Garth Brody can be reached at [email protected].
Chris Collins • Jan 5, 2010 at 1:13 pm
I Agree, I thought Skasome had the crowd alot better than any of the other openers..What happened there garth? as soon as they Played keasbey, and that really cool last song (I think they called it TMS?) the crowd was bumping! And you can’t really call that a ska show. This is what you had:
Skasome Society: Easily the best band there, Kudos to those guys! they were the only 3rd wave true ska band!
The Stereo State: Bunch of drunk kids playing punk music……not ska…….
Ill Scarlet: I have to say at first I was taken back, but those guys have some dirrrrtttyyy sick reggae/two tone beats. Still not ska though
Big D: With the exception of LAX, and mabey one other, Big D is Hardly the ska it used to be. And the only reason they had their crowd bumping so hard is because everyone knew who they were. Still not totally ska.

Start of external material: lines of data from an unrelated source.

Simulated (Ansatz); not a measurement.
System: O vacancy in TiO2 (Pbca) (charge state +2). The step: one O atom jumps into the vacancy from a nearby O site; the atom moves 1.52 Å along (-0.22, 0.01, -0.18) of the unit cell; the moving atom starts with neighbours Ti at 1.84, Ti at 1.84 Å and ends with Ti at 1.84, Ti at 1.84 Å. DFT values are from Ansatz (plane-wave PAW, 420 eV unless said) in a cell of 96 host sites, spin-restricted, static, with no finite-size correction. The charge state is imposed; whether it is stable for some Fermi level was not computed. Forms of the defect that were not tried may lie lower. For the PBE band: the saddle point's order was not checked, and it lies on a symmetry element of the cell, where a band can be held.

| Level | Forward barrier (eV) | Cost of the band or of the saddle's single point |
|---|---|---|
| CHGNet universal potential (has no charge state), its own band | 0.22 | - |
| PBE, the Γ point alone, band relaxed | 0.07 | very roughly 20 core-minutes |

So the Irony of this the only bands that were ska were: Skasome Society and Big D. If I had it my way, I would have gone Stereo State, Ill Scarlet, Skasome Society, and then Big D
Chris
Spooky Mulder • Nov 27, 2009 at 12:17 pm
THE TRUTH IS OUT THERE.
Skally Sue • Nov 26, 2009 at 9:48 pm
I’m confused…Skasome Society had the crowd moving, and THEN the energy in the room died when the Stereo State played. The place went NUTS when Skasome played keasby nights and their last song!
And illScarlet was ok, it seemed like nobody was into them until halfway through their set. And as for Big D…yea, i appreciate the new direction their going in but I say stick to the third wave ska.
can’t wait for the next wmass ska show!